China’s Top 6 State-Owned Banks See Sharp Drop in Personal Housing Loans Total Compared to Last Year

In China, the scale of personal housing loans continues to shrink under the dual impact of the downward trend in real estate and weak demand. In 2025, the outstanding balance of housing loans of the six major state-owned banks decreased by more than 700 billion yuan, a larger decrease compared to the previous year. Experts attribute this trend to early repayments by the public and a lack of high willingness to purchase homes.

The six major state-owned banks in China (Industrial and Commercial Bank of China, Agricultural Bank of China, Bank of China, China Construction Bank, Bank of Communications, China Postal Savings Bank) are the main lenders for personal housing loans.

According to a report by the Daily Economic News on April 4, 2025, the total outstanding balance of personal housing loans of the six state-owned banks was approximately 24.48 trillion yuan, a decrease of 711.516 billion yuan compared to the previous year. In 2024, the total balance of personal housing loans decreased by 621.057 billion yuan.

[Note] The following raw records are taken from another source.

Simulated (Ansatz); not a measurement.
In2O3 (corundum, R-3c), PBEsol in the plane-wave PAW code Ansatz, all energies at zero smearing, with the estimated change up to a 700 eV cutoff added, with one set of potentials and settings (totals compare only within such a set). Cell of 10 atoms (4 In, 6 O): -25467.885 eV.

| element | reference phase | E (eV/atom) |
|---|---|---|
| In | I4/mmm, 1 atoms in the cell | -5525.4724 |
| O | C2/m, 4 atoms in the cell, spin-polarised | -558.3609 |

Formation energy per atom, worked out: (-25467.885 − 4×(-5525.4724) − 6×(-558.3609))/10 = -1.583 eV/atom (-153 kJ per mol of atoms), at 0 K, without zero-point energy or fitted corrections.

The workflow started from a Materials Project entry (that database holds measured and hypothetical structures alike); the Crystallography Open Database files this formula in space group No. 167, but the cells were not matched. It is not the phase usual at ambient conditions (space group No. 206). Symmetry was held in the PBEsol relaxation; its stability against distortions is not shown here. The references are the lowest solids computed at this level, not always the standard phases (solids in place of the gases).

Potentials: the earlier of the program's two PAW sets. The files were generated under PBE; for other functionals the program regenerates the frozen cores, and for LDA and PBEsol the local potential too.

In the first half of 2025, the total decrease of the six state-owned banks was about 107.8 billion yuan, significantly lower than the 325.5 billion yuan in the first half of 2024; in the second half of 2025, there was a substantial decrease of about 602.2 billion yuan, leading to a faster deceleration, further widening the overall shrinkage of personal housing loans compared to 2024.

As the balance of personal housing loans continues to shrink, the total balance of personal housing loans of the six state-owned banks has bid goodbye to the “6 trillion yuan era.” In 2025, only seven out of the ten joint-stock banks saw growth in the balance of personal housing loans, while the rest experienced declines.

Wang Pengbo, Chief Analyst at Bocom International, stated that the decline in mortgage balances is a result of residents repaying mortgages early combined with a low willingness to purchase homes last year.

In the second half of 2022, China saw a “trend of early repayments,” with people rushing to repay their mortgages early. Wang Pengbo mentioned that early repayment situations still exist now, but it is not as prevalent as in previous years.

“The decision to repay a mortgage early depends on the difference between the current investment or savings return level of consumers and the reduced mortgage interest rates,” said Wang Pengbo. If the investment return rate is higher than the loan interest rate, it may be advisable to allocate more funds to investment; otherwise, partial or complete repayment of the loan could be considered.

Yang Haiping, a contracted researcher at the Beijing Wealth Management Industry Association, pointed out that the real estate sector is still in a period of adjustment, with many potential buyers adopting a cautious stance, overall resulting in weak loan growth.

According to Caixin, an insider from a state-owned bank revealed that the trend of early repayment of mortgages continued into 2025, but it significantly declined compared to its peak in 2024. Due to the decline in market demand, the new market offerings for mortgages have not met expectations, leading to a continued decrease in the scale of mortgages, a phenomenon seen across the industry.